To understand the reason why we need smart aquaponics, think about your childhood. We all loved fish tanks. You probably won a goldfish at the nearby festival or talked your family into a mini aquarium with a catfish and a sucker fish. But you, like everyone, likely learned how to care for fish the hard way: by killing lots of fish. Those pesky goldfish hardly lasted a few days.

Why do so many fish die? Simply: running any fish tank is very complicated. A successful fish tank requires constant monitoring of everything: PH levels, Nitrates/Nitrites, & temperature. If any of these measurements get out of whack, prompt corrective action is needed to prevent further deterioration.

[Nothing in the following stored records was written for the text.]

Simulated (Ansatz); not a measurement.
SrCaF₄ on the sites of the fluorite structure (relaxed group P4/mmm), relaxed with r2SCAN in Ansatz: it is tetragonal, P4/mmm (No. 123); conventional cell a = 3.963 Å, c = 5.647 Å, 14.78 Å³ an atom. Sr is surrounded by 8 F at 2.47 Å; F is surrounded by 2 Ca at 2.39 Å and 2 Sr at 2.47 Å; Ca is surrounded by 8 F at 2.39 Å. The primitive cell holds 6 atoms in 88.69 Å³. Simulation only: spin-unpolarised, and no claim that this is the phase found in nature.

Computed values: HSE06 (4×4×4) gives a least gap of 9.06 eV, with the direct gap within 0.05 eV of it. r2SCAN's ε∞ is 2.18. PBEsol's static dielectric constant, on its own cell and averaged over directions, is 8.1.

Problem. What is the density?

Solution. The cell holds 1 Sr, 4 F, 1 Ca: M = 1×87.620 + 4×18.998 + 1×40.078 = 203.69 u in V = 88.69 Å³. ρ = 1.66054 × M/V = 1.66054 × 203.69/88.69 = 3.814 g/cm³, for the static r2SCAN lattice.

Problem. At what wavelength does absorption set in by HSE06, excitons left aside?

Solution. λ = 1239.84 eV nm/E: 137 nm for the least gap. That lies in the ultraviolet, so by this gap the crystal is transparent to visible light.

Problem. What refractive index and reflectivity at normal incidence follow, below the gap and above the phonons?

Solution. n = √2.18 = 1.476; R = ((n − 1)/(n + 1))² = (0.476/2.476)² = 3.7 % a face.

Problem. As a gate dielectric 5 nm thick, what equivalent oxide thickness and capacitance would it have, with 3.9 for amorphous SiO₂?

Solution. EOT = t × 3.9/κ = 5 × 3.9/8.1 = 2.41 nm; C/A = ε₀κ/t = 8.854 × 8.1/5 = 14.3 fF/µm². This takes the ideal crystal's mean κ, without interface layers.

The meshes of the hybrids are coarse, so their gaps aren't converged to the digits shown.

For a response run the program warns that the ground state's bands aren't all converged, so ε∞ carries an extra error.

In sum, maintaining a tropical fish tank is tough to do well. It’s also offers some useful insight into what it takes to maintain a productive aquaponics system.

The Promise of Aquaponics

For those of you not familiar with aquaponics, it is simply a food production system that..

  • combines hydroponics (growing vegetables without soil) and
  • aquaculture (raising fish) in a
  • synergistic way (the fish waste is used as plant food).

The result?  It’s an intensive farming system that lets you grow lots of calories in a very small space.  This makes it a very attractive solution for home or community resilience (and if near a city, income).

However, as mentioned earlier, it’s hard to maintain optimal levels of production in an aquaponics system.

So, for aquaponics to become a system that we can rely upon to regularly produce food, as well as a system that doesn’t chew up all of our time, we need to see some improvements made.

One of the ways to improve it is to make the system smarter.

Smart Aquaponics

Fortunately, there are lots of people tinkering on ways to make aquaponics systems smarter.

One of the best efforts I’ve found comes from Eric Maundu at Kanji Grows, an urban gardening and aquaponics company (one of a growing number of resilient ventures that seem to pop up all over the US/EU).

He’s been working on a wireless control system that automates the measurements and corrective actions required to maintain a high performance aquaponics system.

Eric’s goal is to build a system that measures all the parameters that one has to check manually:

  • water movement,
  • water in fish tank, pipes and growbed
  • water quality, oxygen, redux, ph, tds, nitrogen(nh4,no2,no3), temperature, clarity
  • environmental parameters such as leaks,
  • co2, humidity, lighting, intruders (e.g. kids playing at tank).

 

He also wants the system to control:

  • water cycles,
  • lighting(for indoor),
  • temp,
  • ventilation,
  • water quality,
  • refilling,
  • feeding.

His final goal is for the system to publish its status on Twitter and allow management through an smart phone interface.

Here’s the wireless control system in its nifty DiY waterproof case.

The control system can turn on and off valves that connect the tank and grow beds.

Here’s a picture of the system’s grow beds.

There’s plenty more we can cover on smart aquaponics in a future letter. That’s all for now.